The first decade of my career was very technical in its focus. I was a research kind of person then. I wrote a lot of technical papers and got published.

Then came my reinvention. I was technically strong, but I started to recognize a need to understand the big picture. That is, how to take technical advances and create an impact in the real world.

So, I went back to school and did an MBA at Wharton (at the University of Pennsylvania.) I went into consulting and worked in a range of roles. Nowadays, I am focused on issues like responsible AI, ethics, and policy.

That brings us to your current role at Microsoft. Can you explain what a National Technology Officer does? 

My role involves thinking about the next generation of technology – emerging topics that are beyond our current horizon. How will these impact not only our business and our customers, but also society as a whole? It is a technology-specific role with a national circle of concern.

I look at how Microsoft can help my country achieve its potential. How it can empower people, communities, and governments. The effects of technology go well beyond business. They impact individuals and society as well.

Tell us about your work as part of the Sensitive Uses Working Group of AETHER?

We look at the challenges that AI innovations can bring across the globe. It’s a matter of not just asking what AI can do, but what AI should do. There are situations when we need to pause and think about where we are heading and the consequences.

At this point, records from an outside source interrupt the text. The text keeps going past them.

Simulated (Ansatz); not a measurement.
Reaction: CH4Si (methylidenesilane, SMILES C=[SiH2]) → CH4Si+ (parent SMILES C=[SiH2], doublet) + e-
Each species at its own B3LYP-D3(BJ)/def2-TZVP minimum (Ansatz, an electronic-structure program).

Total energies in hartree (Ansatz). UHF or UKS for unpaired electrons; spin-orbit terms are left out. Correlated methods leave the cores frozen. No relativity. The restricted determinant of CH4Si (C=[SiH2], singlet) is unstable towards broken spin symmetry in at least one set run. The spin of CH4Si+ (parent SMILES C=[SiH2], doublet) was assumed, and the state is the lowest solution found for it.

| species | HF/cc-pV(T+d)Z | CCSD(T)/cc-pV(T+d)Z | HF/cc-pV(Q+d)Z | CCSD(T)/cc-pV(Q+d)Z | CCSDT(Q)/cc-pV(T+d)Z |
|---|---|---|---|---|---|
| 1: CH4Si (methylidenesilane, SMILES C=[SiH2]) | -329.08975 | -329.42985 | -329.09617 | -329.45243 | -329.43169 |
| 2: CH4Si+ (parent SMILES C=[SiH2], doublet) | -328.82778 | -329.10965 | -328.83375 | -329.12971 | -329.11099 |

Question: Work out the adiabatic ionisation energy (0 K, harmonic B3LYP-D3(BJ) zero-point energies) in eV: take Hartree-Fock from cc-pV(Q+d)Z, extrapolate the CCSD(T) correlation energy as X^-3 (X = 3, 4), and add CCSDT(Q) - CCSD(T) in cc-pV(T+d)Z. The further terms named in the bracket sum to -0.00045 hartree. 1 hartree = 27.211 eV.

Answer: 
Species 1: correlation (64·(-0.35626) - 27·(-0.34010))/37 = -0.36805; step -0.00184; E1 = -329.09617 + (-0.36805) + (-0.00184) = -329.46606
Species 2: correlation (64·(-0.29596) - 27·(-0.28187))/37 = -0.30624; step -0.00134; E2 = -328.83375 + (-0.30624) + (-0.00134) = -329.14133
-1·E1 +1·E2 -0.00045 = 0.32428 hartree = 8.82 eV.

We have laid out six ethical principles for AI: fairness; reliability and safety; privacy and security; inclusiveness; transparency; and accountability.

By holding these principles up like a mirror, we set standards for the company and guidelines for our customers and partners.

Why did you join this group?

I was asked to join the effort and at first I declined. I believed I had just too much on my plate with all my other responsibilities. But then, the following weekend, I watched a documentary about how technology was used to interfere with the (2016) U.S. elections.

It made me realize that I had to contribute. It was just too important. Sometimes serendipity makes you realize that your day job is not enough. You are being called to do something that is above and beyond. And you must rise to the opportunity, no matter what.

You work across India, which is a massive and diverse nation. How important is it for Microsoft to pursue policies of diversity and inclusiveness globally?

Our mission is to empower every person and every organization on the planet to achieve more. To empower people, you need to have some understanding of their perceptions and backgrounds.

So, we need diversity and inclusion in our company to really have a shot at carrying out our mission. We also need to be inclusive. I am a pretty bold person, and I do speak my mind. It is not just a gender thing.

But as a woman, perhaps, and also as a former strategy consultant, I am pretty perceptive about what is happening in a room or in a team. Are people stressed? Are people getting on each other’s nerves? Or is somebody feeling that they are not being included? You must care and be courageous about calling that out.